C: Board of Directors (Executive Board):

  1. CPA’s Board of Directors is the policymaking/executive body of the Committee. CPA’s Board of Directors directs and oversees the ways and means required to advance the Committee’s ideals and objectives.
  2. At the early, formation stage of the Committee, members of the Board of Directors shall be appointed by the Founder of the Committee. The Founder of the Committee has the authority to determine/adjust the number of board’s members according to the needs of the Committee.
  3. A year from the approval date of these bylaws (May 29, 2022), the elected members of the new Board of Directors shall be elected by the High Council.
  4. CPA’s Board of Directors consists of the Founder of the Committee (permanent member), the chairman, the individual in charge of finance (CFO), and the elected members of the Board of Directors.
  5. All actions and decisions of the Board of Directors are subject to the principles set forth in these bylaws and shall be voted on by a simple majority of the Board.
  6. The Board is accountable to the High Council of the Committee for Peace. The Board is responsible for planning the Committee’s actions and activities, sound leadership of the Committee, implementation of Committee’s programs, and admitting new members into the Committee.
  7. The elected members of the Board of Directors are elected every two years by the High Council through secret ballots (in person or through the Internet) for a term of two years.
  8. Up to ten days from the date of its election, the Board of Directors elects and announces the chairman and the person in charge of the finances of the committee. If the members of the Board of Directors fail reach consensus on the election of the chairman and the person in charge of financial affairs during this period, the High Council shall convene again and elect a new Board of Directors.
  9. The Chairman of the Board is responsible for representing the Peace Committee to external bodies and authorities. The Chairman of the Board may, if necessary, delegate the task of external representation to another member or other members of the Board.
  10. The Board of Directors shall have the authority to terminate a member’s membership in the Committee in cases where a member violates the principles set forth in these bylaws or in its Mission Statement.
  11. The Board of Directors normally meets once a month, reviews and approves the CEO’s performance, and communicates the next month’s work instructions to the CEO. The meetings of the Board of Directors are chaired by the chairman of the Board. The Chairman of the Board may temporarily delegate the chairmanship of the meetings to another member of the Board in case of health excuses, travel, or other personal excuses. The Chairman of the Board of Directors may, if necessary, convene an extraordinary meeting of the Board of Directors or the High Council.
  12. Members of the Board of Directors perform their duties on an honorary basis and are not entitled to any salary or privilege. They shall not demand any remuneration for the work they perform in the business of CPA. The information provided at the meetings of the Board of Directors is the intellectual property of the Committee. No member of the Board of Directors shall use such information for personal monetary or non-monetary purposes. The chairman or members of the Board of Directors, their close friends, and their family members, are under no circumstances allowed to take personal advantage of the name, resources, activities, or contracts of the Committee.
  13. If a member of the Board of Directors does not attend three consecutive meetings of the Board without a valid excuse, the Chairman of the Board is obligated to suspend his/her membership in the Board and inform other members of the Board of his/her decision. The Board of Directors shall terminate the membership of the absentee in the Board with a 50+1 vote.
  14. Minimum expenses of business trips of the Board members, if necessary and possible, shall be paid by the Committee.
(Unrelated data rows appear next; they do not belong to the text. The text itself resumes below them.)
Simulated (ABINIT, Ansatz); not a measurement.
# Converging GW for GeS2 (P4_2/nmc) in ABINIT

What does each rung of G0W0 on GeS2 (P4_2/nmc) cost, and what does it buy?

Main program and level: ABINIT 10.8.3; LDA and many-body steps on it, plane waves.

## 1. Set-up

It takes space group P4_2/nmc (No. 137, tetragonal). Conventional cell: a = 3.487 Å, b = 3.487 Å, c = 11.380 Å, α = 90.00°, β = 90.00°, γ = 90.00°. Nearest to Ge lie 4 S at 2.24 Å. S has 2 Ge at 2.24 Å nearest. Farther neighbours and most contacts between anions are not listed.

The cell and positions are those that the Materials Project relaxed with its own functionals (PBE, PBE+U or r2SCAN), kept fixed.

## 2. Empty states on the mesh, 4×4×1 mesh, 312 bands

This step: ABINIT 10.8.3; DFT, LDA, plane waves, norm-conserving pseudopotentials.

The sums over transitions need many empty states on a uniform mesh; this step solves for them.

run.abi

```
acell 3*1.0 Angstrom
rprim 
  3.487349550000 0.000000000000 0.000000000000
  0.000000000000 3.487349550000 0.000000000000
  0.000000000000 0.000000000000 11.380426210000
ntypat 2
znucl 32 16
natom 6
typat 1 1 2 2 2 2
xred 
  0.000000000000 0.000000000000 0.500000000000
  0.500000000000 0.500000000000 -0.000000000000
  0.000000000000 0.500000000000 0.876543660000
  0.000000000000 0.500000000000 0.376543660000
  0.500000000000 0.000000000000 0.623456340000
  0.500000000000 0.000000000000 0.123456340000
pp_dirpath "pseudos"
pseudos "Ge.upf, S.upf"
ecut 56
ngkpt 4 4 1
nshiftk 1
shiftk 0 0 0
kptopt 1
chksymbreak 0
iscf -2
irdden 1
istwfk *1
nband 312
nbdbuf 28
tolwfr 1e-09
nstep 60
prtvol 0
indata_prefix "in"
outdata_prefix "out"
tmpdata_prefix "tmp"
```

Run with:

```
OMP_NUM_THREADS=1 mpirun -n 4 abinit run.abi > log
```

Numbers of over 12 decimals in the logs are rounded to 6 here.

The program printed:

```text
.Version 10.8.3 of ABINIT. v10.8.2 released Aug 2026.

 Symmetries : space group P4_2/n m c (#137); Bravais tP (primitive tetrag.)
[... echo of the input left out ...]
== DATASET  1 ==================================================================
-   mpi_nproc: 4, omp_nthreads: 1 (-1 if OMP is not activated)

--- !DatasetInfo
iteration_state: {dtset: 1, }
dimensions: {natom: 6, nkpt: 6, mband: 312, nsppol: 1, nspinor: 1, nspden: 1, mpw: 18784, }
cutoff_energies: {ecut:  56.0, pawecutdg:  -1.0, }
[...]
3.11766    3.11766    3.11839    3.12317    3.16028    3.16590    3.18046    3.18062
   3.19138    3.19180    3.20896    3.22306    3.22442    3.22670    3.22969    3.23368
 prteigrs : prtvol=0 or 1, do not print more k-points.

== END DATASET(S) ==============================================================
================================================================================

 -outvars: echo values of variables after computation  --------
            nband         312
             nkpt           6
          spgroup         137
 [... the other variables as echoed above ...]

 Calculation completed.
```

D: Chief Financial Officer (CFO):

  1. The Chief Financial Officer of the Committee is a member of its Board of Directors and is elected by internal elections of the Board of Directors for a term of two years.
  2. The bank account(s) and finances of the Committee is (are) managed and overseen by CFO.
  3. The CFO has the following responsibilities:

                   3.1 Monitoring and systematic recording of revenues, expenses, and assets of the Committee. All expenses                           and revenues of the Committee must be recorded and reported in a computerized system, consistent with                         the law, and accompanied by legally acceptable bills and receipts.

                   3.2 Presenting the financial report of the Committee (revenues and expenses) to the monthly meetings of the                     Board of Directors.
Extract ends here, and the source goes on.